Numerous plaques and awards are proudly displayed around her office, including awards for sweepstakes and best all-around student newspaper. There is no coffee mug to be seen. Not even a water bottle or old restaurant cup can be found. But even in such a tidy space, a stack of newspapers to the right side of her desk makes it clear that she is a journalism professor. She explains that she collects newspapers from all over the world.

“I have papers from countries such as Kuwait, Saudi Arabia, Korea, India, Taiwan, China, and many more. Students bring me papers from places they visit, and when I am given one from a new country, you would think I was a kid in a candy store.”

LITTLE DID SHE KNOW…Kendig began her tenure at UMHB in 2001, although this was not her first encounter with the university. As a child, Kendig lived in Fort Smith, Ark., and her best friend was related to the family for whom Wells Science Hall was named.
“My friend’s family used to come to Belton all the time to visit family. When I was about eight years old, I begged my dad to let me come out and visit the campus. I remember the big tall trees and how beautiful it was, even at that time.”
Little did she know that decades later she would find herself back on UMHB’s campus as a professor.

Conversations with Kendig always seem to turn to The Bells, UMHB’s school newspaper, which she has advised since 2001. It is clear that her true passion is helping guide her students from apprehensive first-year journalism students into budding reporters. She has been known to recruit many promising young writers from her classes onto The Bells staff.
She smiles as she recalls the surprise she received in 2006, when she was named Adviser of the Year during the annual Texas Intercollegiate Press Association (TIPA) conference she and her students attend each spring.
“I was secretly nominated by my students and didn’t find out that I received the award until my name was called at the awards ceremony at the end of the weekend. The award means so much to me because I know that it came from my students.”

In her spare time, Kendig is working on an ongoing project about the Baptist Student Ministry (BSM). This worldwide organization traces its roots back to UMHB, where the very first chapter was chartered in 1922. Eventually, she would like to publish her research in a book. But for now, she plans to publish the two history chapters as articles.
“We’ve had some really interesting things start at UMHB. This campus has been blessed with a lot of unusual, great things that have come out of it. I love bringing attention to these little nuggets of school history. It’s fascinating.”


IMG_4901Dr. David Holcomb

History and political science professor Dr. David Holcomb warmly greets visitors to his small, cozy office on the third floor of Heard Hall. Camouflaged in the piles of papers on his desk is a coffee mug that he typically sips as he visits with students.

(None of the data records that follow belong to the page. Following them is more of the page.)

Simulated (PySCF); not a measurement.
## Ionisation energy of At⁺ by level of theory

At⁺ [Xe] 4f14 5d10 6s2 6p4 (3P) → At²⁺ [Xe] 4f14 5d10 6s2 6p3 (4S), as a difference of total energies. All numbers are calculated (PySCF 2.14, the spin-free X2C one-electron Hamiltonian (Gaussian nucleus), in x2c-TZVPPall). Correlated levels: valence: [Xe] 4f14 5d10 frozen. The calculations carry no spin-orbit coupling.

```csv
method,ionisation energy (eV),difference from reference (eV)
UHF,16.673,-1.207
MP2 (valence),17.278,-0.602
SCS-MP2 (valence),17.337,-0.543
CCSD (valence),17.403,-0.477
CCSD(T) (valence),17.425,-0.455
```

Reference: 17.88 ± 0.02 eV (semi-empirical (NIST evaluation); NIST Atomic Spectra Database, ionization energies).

Holcomb is known for his challenging and thought-provoking lectures, which demonstrate his passion for diving into the complexities of controversial topics such as religion and politics. But he is equally known among his students for his sense of humor.

“I have a cheesy, corny sense of humor that I torture my students with on a regular basis. I get a lot of eye rolls in the classroom,” he laughs.


Holcomb has coordinated the UMHB London Studies program since 2007. Each spring semester, the program gives ten students the opportunity to study abroad in London. During that time, students take a full load of classes, instructed by both British and American faculty. Every Friday, they take trips to places such as Canterbury and Hampton Court. Weekly theater and musical productions are also part of the London Studies program curriculum.

Holcomb had a similar experience as a student at William Jewel College in Missouri, so coordinating the program felt like a natural fit.

“One of the most significant events during my undergraduate career was the opportunity to spend a semester studying in Oxford, England,” he says. “I was able to take courses in the British tutorial fashion under some brilliant Oxford professors. My tutor in the French Revolution could read and write in 24 different languages!”

Once his semester abroad ended, Holcomb and his roommate spent a month backpacking through Europe: traveling to Amsterdam, visiting the Christmas markets in Germany, skiing the Alps in Switzerland, visiting the Louvre in Paris, and attending Midnight Mass on Christmas Eve in St. Peter’s Cathedral at the Vatican.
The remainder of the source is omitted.